Kevin Costner, who plays Kent's earthly father, says, "It's not from this world Clark and neither are you."
"You have to decide what kind of man you want to be," he continues, "Whether his
character is good or bad, he's going to change the world."
As Costner speaks, footage of a now-grown Superman is shown, as he flies through the sky with a sonic boom behind in his wake.
Cavill then narrates how his father felt the world wasn't ready for Superman and we see footage of Superman being escorted by the military.
Next, Superman is seen flying to engage what appears to be the film's main villain, General Zod (originally played by Terrence Stamp in "Superman II").
There is also a brief scene of Crowe back on Krypton, wearing a grey superman costume and preparing to send a baby Superman off to Earth from the dying planet of Krypton.
"We had to act as if no films had been made," Snyder said when asked if "Man of Steel" references any of the earlier Superman films. "This is the first Superman movie in our heads. We couldn't steal from any of the other films."
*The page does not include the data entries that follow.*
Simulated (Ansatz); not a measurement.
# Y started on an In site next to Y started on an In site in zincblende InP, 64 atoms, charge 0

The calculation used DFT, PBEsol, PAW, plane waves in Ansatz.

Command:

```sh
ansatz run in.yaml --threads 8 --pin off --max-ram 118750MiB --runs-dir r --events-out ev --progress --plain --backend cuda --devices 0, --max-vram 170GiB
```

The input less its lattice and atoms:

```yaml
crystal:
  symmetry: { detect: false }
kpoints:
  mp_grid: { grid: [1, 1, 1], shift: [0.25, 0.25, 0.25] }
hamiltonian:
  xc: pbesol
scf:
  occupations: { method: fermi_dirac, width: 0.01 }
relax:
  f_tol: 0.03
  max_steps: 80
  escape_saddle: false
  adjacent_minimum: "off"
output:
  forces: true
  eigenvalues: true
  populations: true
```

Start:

Cavill said he based his inspiration on the Superman character from two modern comic book storylines, rather than on any of the previous cinematic portrayals.
"Primarily, 'The Death of Superman.' and 'The Return,'" Cavill said. "Beyond that, 'Red Son," an alternate Superman storyline which imagines what would of become of the character had landed in the Soviet Union rather than fictional Smallville, Kansas.
Snyder refused to answer directly when asked if Zod is in fact in the film. But he all but gave away the secret, smiling broadly when asked, and saying, "Everyone in the film has to be relatable. If it were him [Zod], just in theory, he'd have to be super relatable."
Snyder was also asked if the Superman reboot was part of a larger planned effort to launch a "Justice League" film that could eventually compete with Marvel's "Avengers" film.
"We know that Superman is the jewel of the DC universe and we want to first get his house in order," Snyder said. "Beyond that, we'll see."
And in a lighter moment, Snyder was asked who would win in a fight between his Superman and Christopher Nolan's Batman."I love Batman, he's awesome," Snyder said. "But, really?"